Continued from February 2013 CTI Newsletter
New LED Lighting For The Stamford Train Station
If you are driving up the east coast from New York City to Boston it's impossible to miss the bold new lighting on the Stamford, Connecticut train station. The story behind this installation is part of a larger story that is taking place all over the world: LED architectural lighting controlled by wireless DMX. Every municipality wants to be involved with the growing trend of revitalizing their central cities with new lighting, controlled in new ways.
We spoke with one of this project's leaders, Jamie Burnett, about this very challenging and beautiful installation.

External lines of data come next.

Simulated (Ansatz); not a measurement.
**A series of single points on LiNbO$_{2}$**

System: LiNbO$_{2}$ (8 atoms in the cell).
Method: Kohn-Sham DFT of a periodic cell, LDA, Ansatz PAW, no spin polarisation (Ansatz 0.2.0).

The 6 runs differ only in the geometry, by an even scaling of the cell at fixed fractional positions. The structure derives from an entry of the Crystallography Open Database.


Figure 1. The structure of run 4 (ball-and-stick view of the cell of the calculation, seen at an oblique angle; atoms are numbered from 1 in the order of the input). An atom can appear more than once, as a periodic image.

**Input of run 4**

Installation crew: Ben Haverkampf, Rich Burkam and Jamie Burnett. with support from Sandy Garnett.
System design: Jamie Burnett and Steve Hamelin.
Proposal Design and Prep: Sandy Garnett, Joy Wulke
Equipment and LED Neon Prep: Supertech crew; Tony Stubbs, Todd Paskin.
Key City of Stamford officials: : Anthony Bosco, consultant city of Stamford; Laure Aubuchon, Director of Economic Development city of Stamford; Rod Frantz Representing the Department of Economic and Community Development (DECD); Connecticut Office of the Arts (COA)
CTI: How did this project come about? Who decided that the Stamford train station should receive a modern lighting treatment?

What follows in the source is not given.